ESPN managed to achieve the impossible Tuesday night: The network united Ohio State and Michigan fans in hatred of the same thing.
They both despised the seldom-used floor-level camera angle at which ESPN broadcast the entirety of Tuesday's game between the Buckeyes and Wolverines.
Whereas a typical elevated camera angle allows viewers to see the whole floor without issue, the floor-level angle frequently left viewers with an obstructed view of the ball or no view at all. Ninety-six percent of Twitter users who voted in Rivals recruiting analyst Brandon Brown's poll said they did not like the camera angle and a sampling of tweets about the game reflected similar sentiment.
Things better than this @espn camera angle:
-Ending the McRib.
-Ads on YouTube.
-Working on Saturday.
— BT Powerhouse (@BTpowerhouse) February 17, 2016
@espn I'm turning off the Michigan vs Ohio State game. You know why....this ridiculous camera angle. I'm nauseous.
— Kyle Frankel (@kylefrankel) February 17, 2016
Every jump shot is like its own mini trivia game: Did this Zak Irvin shot go in? pic.twitter.com/P25SH2m7Ta
— Alejandro Zúñiga (@ByAZuniga) February 17, 2016
Maybe for the second half @ESPN will give us the "sitting behind a tall guy" camera angle.
— Michael Citro (@11W_Michael) February 17, 2016
Maybe y’all just need to reference Ben Simmons when complaining about the camera angle. Perhaps that will work.

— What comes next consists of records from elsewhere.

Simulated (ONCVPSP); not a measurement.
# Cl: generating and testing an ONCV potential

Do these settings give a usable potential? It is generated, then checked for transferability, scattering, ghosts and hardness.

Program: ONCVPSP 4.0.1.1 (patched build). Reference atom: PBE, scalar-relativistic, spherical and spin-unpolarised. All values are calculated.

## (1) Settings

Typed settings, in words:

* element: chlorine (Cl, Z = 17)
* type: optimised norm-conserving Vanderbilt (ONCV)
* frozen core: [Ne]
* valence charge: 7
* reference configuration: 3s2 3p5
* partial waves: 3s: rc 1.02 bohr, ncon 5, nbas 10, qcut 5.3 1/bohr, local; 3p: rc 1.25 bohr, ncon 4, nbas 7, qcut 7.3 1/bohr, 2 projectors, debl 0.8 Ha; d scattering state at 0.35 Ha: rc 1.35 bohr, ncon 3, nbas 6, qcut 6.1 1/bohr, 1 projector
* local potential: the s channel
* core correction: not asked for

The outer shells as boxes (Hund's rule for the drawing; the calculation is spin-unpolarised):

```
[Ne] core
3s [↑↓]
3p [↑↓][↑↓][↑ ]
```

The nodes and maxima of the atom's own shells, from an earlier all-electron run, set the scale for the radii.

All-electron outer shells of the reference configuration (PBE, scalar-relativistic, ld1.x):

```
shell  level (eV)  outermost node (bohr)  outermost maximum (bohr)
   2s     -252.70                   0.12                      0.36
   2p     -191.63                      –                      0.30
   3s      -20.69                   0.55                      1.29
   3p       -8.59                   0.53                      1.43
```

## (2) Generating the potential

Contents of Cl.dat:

— Chris Dobbertean (@ChrisDobbertean) February 17, 2016
Every few minutes, ESPN play-by-play man Bob Wischusen did his best to explain to confused viewers why the network was using this unusual angle. He said it was to allow the TV audience to better appreciate the speed and athleticism of the players.
"Tonight we're trying something a little different," Wischusen said. "We're trying to let you appreciate the speed of this game.
"We get to watch these games from down close at the floor seats. We're giving you the chance to do that as well and appreciate how fast these games are played."
The trouble with that rationale is that Michigan-Ohio State was hardly a showcase for fast-paced basketball. The Buckeyes entered play 168th in adjusted tempo. The Wolverines were 305th.
Ultimately the floor seats camera view might have been a success if ESPN had used it sparingly, but it detracted from the game the way it was deployed Tuesday night. Viewers want to watch the game without repeatedly losing sight of the ball on the far side of the floor behind another player or one of the referees.